Cold War Anthropology by David H. Price

Cold War Anthropology by David H. Price

Author:David H. Price [Price, David H.]
Language: eng
Format: epub
ISBN: 9780822374381
Publisher: Duke University Press
Published: 2016-03-09T18:30:00+00:00


Field Agents

During the Cold War, the CIA occasionally used archaeological projects as cover for collecting foreign intelligence. A onetime CIA chief of station, Baghdad, Wilbur Eveland later described the agency using archaeology covers in Iraq during the 1950s, when “part of the CIA station in Iraq operating under diplomatic cover was so understaffed that even its two secretaries arranged communications drops and safe-house meetings with agents. Wives of the few CIA officers under ‘deep cover’ (education and archaeological) typed their reports and sequestered their children while their husbands met with informants at home” (1980: 46).

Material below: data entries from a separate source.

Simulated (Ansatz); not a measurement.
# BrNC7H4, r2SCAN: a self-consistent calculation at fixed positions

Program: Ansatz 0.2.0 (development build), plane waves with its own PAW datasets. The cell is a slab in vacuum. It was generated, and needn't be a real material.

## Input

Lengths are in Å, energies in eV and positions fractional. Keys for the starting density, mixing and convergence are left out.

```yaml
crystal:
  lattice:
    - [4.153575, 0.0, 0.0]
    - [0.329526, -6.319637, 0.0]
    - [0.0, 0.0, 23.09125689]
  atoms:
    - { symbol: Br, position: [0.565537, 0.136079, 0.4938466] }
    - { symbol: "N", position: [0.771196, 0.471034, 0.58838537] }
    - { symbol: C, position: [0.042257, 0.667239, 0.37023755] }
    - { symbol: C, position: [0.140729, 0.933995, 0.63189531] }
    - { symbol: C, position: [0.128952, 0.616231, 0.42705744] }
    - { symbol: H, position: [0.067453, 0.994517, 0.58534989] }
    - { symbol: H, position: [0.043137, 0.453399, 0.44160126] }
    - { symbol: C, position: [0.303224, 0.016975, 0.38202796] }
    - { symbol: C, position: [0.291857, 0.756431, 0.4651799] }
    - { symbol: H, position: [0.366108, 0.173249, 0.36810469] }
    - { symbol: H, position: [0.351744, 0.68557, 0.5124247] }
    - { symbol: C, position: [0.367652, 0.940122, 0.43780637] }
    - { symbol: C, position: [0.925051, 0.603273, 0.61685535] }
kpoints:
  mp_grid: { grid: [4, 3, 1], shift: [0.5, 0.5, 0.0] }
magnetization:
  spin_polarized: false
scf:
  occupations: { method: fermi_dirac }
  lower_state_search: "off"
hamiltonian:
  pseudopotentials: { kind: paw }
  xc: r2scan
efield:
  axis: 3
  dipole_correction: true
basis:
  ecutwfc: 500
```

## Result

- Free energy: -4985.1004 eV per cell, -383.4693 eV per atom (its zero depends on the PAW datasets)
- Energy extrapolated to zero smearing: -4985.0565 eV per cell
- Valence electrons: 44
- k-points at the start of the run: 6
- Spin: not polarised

Engineer, philanthropist, and archaeological enthusiast John M. Dimick had no formal training in archaeology, but he was an active presence in major archaeological excavations in Guatemala, Egypt, Turkey, Italy, Greece, and elsewhere from 1946 into the late 1960s. His memoir, Episodes in Archaeology, described how observing excavations at the Herculaneum in 1939 kindled his passion for archaeology. This interest led to fund-raising and managerial roles in archaeological excavations on three continents (Dimick 1968). But there was more going on than Dimick described in his memoir; as his November 29, 1983, Washington Post obituary disclosed, “Following service in Spain during World War II, Dimick combined government assignments with archaeological interest while working in Latin America for the U.S. Central Intelligence Agency.”

In 1946, Dimick contacted United Fruit Company founder Sam Zemurray and persuaded him to provide $430,000 for three years of work on Mayan monumental archaeological remains in Guatemala (1968: 26). From 1946 to 1960, Dimick directed the project, hiring Alfred Kidder to undertake the initial surveys. Dimick selected Zaculeu for major restoration efforts, and the crew cleared and excavated the massive temple complex (NBAAA1949 3[3]: 4).

Missing from Dimick’s account of Zemurray’s Guatemala is any depiction of a Yankee banana republic; instead, we have a description of Zemurray as a kind benefactor looking out for Guatemalans’ interests. Dimick praised his patron, writing that during his “own years in Guatemala the usual derogatory comment on the Fruit Company was invariably sweetened with stories of how it had conquered the Latin Americas by force. That is not only unjustified, but untrue. The conquistador was Zemurray. He with his wisdom, his love for the country as well as for self-benefit, was the power who employed the force of arms” (1968: 20).

In 1954, two years after Nasser’s Officers Revolution in Egypt, Dimick directed University of Pennsylvania excavations of the Apis embalming house at Mit Rahineh (Dimick 1968: 66). Dimick and his wife, Teena, took an apartment on the top floor of the Semiramis Hotel in Cairo, where they were near “the living quarters for King Saud of Saudi Arabia” (67). Dimick claimed his work with Arab colleagues in Egypt generated mutual aid and assistance, with “no subterfuge, no double talk” (81). Documents from the Eisenhower administration’s negotiations with the Nasser administration during Dimick’s time in Egypt include notes from diplomatic meetings of American envoy Robert Anderson (who traveled with several CIA personnel in his party) and establish that Dimick provided briefings on the political climate of Egypt, including his own evaluations of Nasser and his administration.